Wall Streeters have been watching with a mixture of exhilaration and uneasiness as the stock market makes a new assault on the 3,000 level in the Dow Jones industrial average.
Analysts say the approach of that milestone seems to underscore the message the market has been sending lately: That the nation, fresh from a decisive military victory in the Middle East, will soon see evidence of recovery from the recession in the domestic economy.At the same time, however, even the congenital optimists of the financial world wonder whether the celebration is getting out of hand.
"The message of the market is that the economy's going to recover, and that it's going to be a much stronger recovery than people have been expecting," said Hugh Johnson at First Albany Corp. in Albany, N.Y.
"In some ways it's a little scary. You can almost get a nosebleed when you look at the levels some stocks are trading at.

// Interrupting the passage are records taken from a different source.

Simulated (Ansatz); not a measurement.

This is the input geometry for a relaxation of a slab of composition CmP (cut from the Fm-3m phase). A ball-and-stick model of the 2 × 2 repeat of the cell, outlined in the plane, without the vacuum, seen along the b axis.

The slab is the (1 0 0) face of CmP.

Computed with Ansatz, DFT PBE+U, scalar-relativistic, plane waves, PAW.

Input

"The market is sending a message, and it had better be right," Johnson added, "or else it has gone too far too fast. Sooner or later investors are going to demand solid signs that a strong recovery is in fact what's going to happen."
Or as Irwin Yamamoto, publisher of an investment advisory service in Kahului, Hawaii, put it, "At this lofty level, the Dow Jones industrial average portrays a near-perfect situation.
"That is why I believe this market could be in deep trouble down the road. Everything must come out just right. There's no room for mistakes."
The market is often celebrated for its ability to defy the worriers and the skeptics. When stocks began their current rally late last year, for instance, gloom abounded about both the recession and the situation in the Persian Gulf.
It is axiomatic in investing that those who get into arguments with the market seldom win.
But right now, many observers see reason enough for caution in the gauges they watch for signs of whether stocks are cheap or expensive.
For one thing, the typical large stock now trades at about 17 times the annual earnings per share of the company it represents.
This price-earnings ratio stands at an "overvalued" level, according to Wright Investors' Service of Bridgeport, Conn., especially given the current level of interest rates.
"The market is now vulnerable to correction," Wright argues, "because it is unlikely that interest rates will fall fast enough or corporate profits will increase fast enough to justify current valuations. War-related euphoria and institutional buying panic cannot support the market ad infinitum."
The Insider, an advisory service in Fort Lauderdale, Fla., points out that top executives, directors and major shareholders have lately turned wary after buying their companies' stocks heavily through the latter stages of 1990.
The firm said late last month that these presumably savvy investors were not yet flashing any dire warnings. But if one uses their behavior as a guideline, said editor Norman Fosback, "it is, frankly, a bit too late to be buying."
Stock traders do have a few tangible signs to go on as they look toward better economic times.
One notable stimulant: The Federal Reserve's recent moves to relax its credit policy, pushing interest rates lower and helping to speed up the growth of the money supply.
These developments "are all good signs and they are the leading indicators of change," said Michael Sherman at Shearson Lehman Brothers Inc. "But the actual benefit of economic activity can lag for months."
Observed Johnson, "There are faint signs of recovery. Now we need stronger signs."